Thursday 21 August 2014

Ode to a single father


There’s a new book out called Single Father, Better Dad (by Mark Tucker), and it got me thinking back to my childhood and reflecting on the great wonder of my own Single Father – a larger-than-life character with an amazing passion for life. 

Dad wasn’t an exemplary husband – he was wild and irresponsible, and he liked the good times to roll on and on (just some of the reasons Mum left him when my sister and I were little). But he was a fabulous father. 

Way back when divorced parents were a rarity among my peers and ‘single dad’ wasn’t yet common terminology, my sweet Dad was leading the way. He cared little for worldly possessions and money was scarce, but he gave my sister and I the greatest gift of all – every single ounce of his spare time. 

Each Saturday without fail he would swing by and collect us in his work van, and we would help him deliver ice-creams and spread his good cheer to all the shops dotted around our outback town. 

Sunday afternoons Dad would pick us up again for our regular family roast with our Croatian grandparents and cousins, after which we’d do the rounds of the neighbourhood, stopping in at countless houses for a chat – to the point where we knew pretty much every living soul in the south part of town.

He’d take us to his favourite football club or to watch the Croatian community gather for a game of bocce or a celebration of some kind. Then, as we got older and occasionally stayed with Dad overnight, he would think up all sorts of mischief for the three of us to get up to… Like scaling the fence of the local pool for a midnight swim, or breaking into a mate’s backyard to give his prize birds a taste of freedom. He'd even let us cut his hair – something I definitely had no talent for.
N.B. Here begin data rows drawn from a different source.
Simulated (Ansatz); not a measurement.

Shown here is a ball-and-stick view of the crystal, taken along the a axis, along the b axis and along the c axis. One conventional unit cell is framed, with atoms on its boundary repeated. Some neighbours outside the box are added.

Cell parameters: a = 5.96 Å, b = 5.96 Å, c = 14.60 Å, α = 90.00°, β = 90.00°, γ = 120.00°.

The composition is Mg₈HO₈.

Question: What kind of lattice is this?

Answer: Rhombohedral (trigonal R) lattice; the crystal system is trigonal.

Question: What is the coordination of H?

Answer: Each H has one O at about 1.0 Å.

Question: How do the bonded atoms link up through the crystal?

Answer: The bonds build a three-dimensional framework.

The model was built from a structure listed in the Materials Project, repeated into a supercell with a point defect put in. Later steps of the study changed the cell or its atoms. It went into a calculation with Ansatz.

There were no curfews if we wanted to go to a party, he had no problem with us going to nightclubs way before we should have been and we could tell him absolutely anything, knowing there would be no judgement and little consequence. It was pretty much like hanging out with an oversized kid – one with an extremely sharp wit, an endless thirst for fun, a car and all the friends you could ever want.

Whenever we parted Dad would throw his arms around us and openly declare his great love – it was a beautiful thing that came so completely naturally to him.
... It's all kids need.

I still have the countless letters he sent when I was all grown up and travelling the world. They’re handwritten in his signature upper-case style and signed off with a giant hand-drawn heart emblazoned with the words ‘I LOVE YOU’, and they will be forever treasured. 

It’s been almost 13 years since that big-hearted man made his grand departure, packing the local cathedral to the rafters with just about everyone he had ever met, and I can still hear his bellowing laugh and feel that boundless love. If X and I have made our sons feel even half as loved as me and my sister, then I would argue that a large part of our job is done. 

Dad certainly had his flaws, and I can’t say whether or not it was being a single father that made him a better dad. But having so much time with him sure made his finest qualities shine as bright as a million stars, and my sister and I can never talk about him without laughing out loud.